The May shipment of our monthly cheese club contains three assertive cheeses you'll want to try in a variety of ways: together and apart, sliced and melted, and crumbled into dishes made with the new growth of spring. Read on to learn about this month's selections and sign up to have this month's club shipped straight to your door!
Oriskany Mini from Cochran Farm 1970 - St. Johnsville, NY
A dense, tart, and yeasty goat’s milk cheese from Cochran Farm 1790. These diminutive drums are dense and clay-like in texture; they melt in your mouth the way peanut butter does. The aroma is profoundly mushroomy and musky, and the flavor is bright, lactic, nutty, and goaty. Cheesemakers Patrick and Gwen Apfel apprenticed with goat cheese makers in France's Poitou region before starting their own creamery, and their savoir-faire shows! This is a goat cheese lover’s cheese: elegant, subtle, yet not shy about its goaty-ness. Each wheel weighs in at 7oz and is aged for 4-6 weeks.

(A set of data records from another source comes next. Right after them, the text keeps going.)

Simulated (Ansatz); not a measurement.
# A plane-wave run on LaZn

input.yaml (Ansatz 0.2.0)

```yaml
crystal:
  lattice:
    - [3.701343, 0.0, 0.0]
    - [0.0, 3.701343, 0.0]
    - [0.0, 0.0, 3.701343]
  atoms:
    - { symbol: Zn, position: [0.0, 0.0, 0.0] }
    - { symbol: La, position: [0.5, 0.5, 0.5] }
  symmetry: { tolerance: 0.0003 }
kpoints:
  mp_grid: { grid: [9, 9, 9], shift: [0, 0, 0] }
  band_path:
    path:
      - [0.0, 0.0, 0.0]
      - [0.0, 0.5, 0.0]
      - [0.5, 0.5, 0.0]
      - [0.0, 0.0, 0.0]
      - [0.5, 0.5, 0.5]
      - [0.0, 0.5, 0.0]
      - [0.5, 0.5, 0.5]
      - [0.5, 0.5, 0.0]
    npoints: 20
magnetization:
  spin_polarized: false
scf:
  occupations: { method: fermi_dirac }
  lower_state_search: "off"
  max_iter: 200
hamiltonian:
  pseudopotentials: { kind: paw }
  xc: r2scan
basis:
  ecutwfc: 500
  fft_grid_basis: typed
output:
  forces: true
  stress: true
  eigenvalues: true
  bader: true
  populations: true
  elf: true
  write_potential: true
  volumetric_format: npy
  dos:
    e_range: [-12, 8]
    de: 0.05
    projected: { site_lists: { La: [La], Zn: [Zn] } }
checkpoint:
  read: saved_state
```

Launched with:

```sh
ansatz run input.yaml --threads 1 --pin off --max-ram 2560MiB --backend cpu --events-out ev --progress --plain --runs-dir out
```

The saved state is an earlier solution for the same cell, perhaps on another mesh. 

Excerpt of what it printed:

Ashbrook from Spring Brook Farm - Warwick, NY
When the FDA decided to blacklist raw milk Morbier cheese from France, we cheesemongers nearly cried. Little did we know that the team at Spring Brook Farm was working behind the scenes to craft a new American artisan original that can go toe to toe with the French! Ashbrook is supple and creamy in texture, and the flavor is fruity and funky with just a hint of vegetal sourness. In homage to Morbier, each wheel contains a line of vegetable ash (maritime pine ash if you’d really like to know!) running through the center of the paste and is aged for at least 3 months by Spring Brook Farm. This cheese is wonderful on a cheese board, scrumptious with charcuterie, and melts like no other, making it a real chameleon in the kitchen. Pair with Riesling, Moscato, Cotes du Rhone, Pinot Noir, dry ciders, and pale ales.
Red Rock from Roelli Cheese Haus - Shullsburg, WI
A new take on two classic cheeses! Orange cheddar cheese meets blue cheese in an epiphany of complementary colors—and awesome flavor too! It is rumored that the first cheeses to be dyed with annatto seed came from Northern France in an effort to appease Napoleon when the French were fighting with the Dutch way back when... (He couldn't get his Edam on the regular. Can you imagine?! France importing cheese from Holland?!) And it is also rumored that American GI's brought that love of orange cheese back with them from France back in WWII. However our cheddars turned orange, it is a cheesy tradition worth celebrating. Red Rock is a brick of orange cheddar cheese from Wisconsin with blue culture and blue veins running through it. The rind is rustic and natural, and allowed to form naturally after the bricks are made. It's a true American original! Aged for 2-3 months.